The Talking Point (January 25) by Human Services Minister Alan Tudge reminds me of a stubborn child with their eyes screwed shut and fingers in their ears, refusing to listen to a word that is said.
The Centrelink debt recovery process is a disaster and must be suspended until the faults are fixed.
Mr Tudge cannot expect to simply ride this out in the hope the caravan will move on.
We have recently seen the focus of the attacks move to people on aged and disability pensions. The 2016 – 2017 Mid-Year Economic and Fiscal Outlook that was sold to us by Morrison in December, then released formally a few weeks ago confirmed there is no chance the government can afford to stop this process. They’ve based most of their economic cost savings around welfare payments, data matching and ‘increasing the integrity of social welfare payments.’

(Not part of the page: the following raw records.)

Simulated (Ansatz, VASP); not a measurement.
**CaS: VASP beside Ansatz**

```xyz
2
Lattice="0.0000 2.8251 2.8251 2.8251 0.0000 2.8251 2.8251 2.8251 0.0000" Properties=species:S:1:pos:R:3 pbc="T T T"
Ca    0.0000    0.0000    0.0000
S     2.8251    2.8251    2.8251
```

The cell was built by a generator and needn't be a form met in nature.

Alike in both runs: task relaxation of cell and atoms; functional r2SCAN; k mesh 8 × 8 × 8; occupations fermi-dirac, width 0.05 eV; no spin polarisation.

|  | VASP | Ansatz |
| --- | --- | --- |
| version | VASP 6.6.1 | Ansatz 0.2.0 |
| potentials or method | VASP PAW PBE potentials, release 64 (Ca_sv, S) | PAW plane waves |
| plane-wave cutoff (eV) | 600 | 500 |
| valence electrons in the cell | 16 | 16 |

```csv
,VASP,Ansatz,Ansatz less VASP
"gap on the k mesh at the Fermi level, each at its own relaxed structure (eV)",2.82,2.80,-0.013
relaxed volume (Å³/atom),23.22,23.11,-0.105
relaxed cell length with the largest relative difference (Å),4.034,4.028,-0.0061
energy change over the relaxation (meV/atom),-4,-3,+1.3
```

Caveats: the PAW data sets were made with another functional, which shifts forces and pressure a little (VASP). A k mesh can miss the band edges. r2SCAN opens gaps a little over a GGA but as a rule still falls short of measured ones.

Shouldn’t we make sure the system works properly before we subject thousands more vulnerable Tasmanians to unwarranted frustration and stress?
It is right for Centrelink to seek to recover money that is legitimately owed from overpayments.
And it is fair enough that Centrelink utilises data-matching with ATO records.
But that should be the beginning and not the end of the process.
Where inconsistency is suggested, surely the next step is to find out whether income has been earned in the same weeks that Centrelink claims have been made.
It is only at this stage that a “please explain” or “please repay” letter should be issued.
Unfortunately, Mr Tudge seems relaxed about Centrelink issuing demands for payments from people who do not actually owe any money. This isn’t the case for the people on the receiving end of the letters. Our office has been overwhelmed by distressed calls from Lyon’s residents who are shattered at the huge debt that has landed on their doorstep.
We are all familiar with mail scams, where thousands of demands for payments are sent out in the hope that a mere handful will pay up without question, rendering a tidy profit for the scammers.
How is this any different?
Now, startling new claims by a Centrelink whistleblower suggest there is an even darker side to this debacle than ham-fisted blundering.
We are now told that Centrelink staff are being instructed not to fix known errors in debt demands, to in effect continue to demand payment even when they know the demand has no merit.
This elevates this issue from blundering to fraud.
These allegations require immediate independent investigation. If found to be true, such instructions are at best deeply unethical and at worst criminally fraudulent.
This entire debt recovery process has been a debacle. Mr Tudge should take his fingers out of his ears, open his eyes, and start again.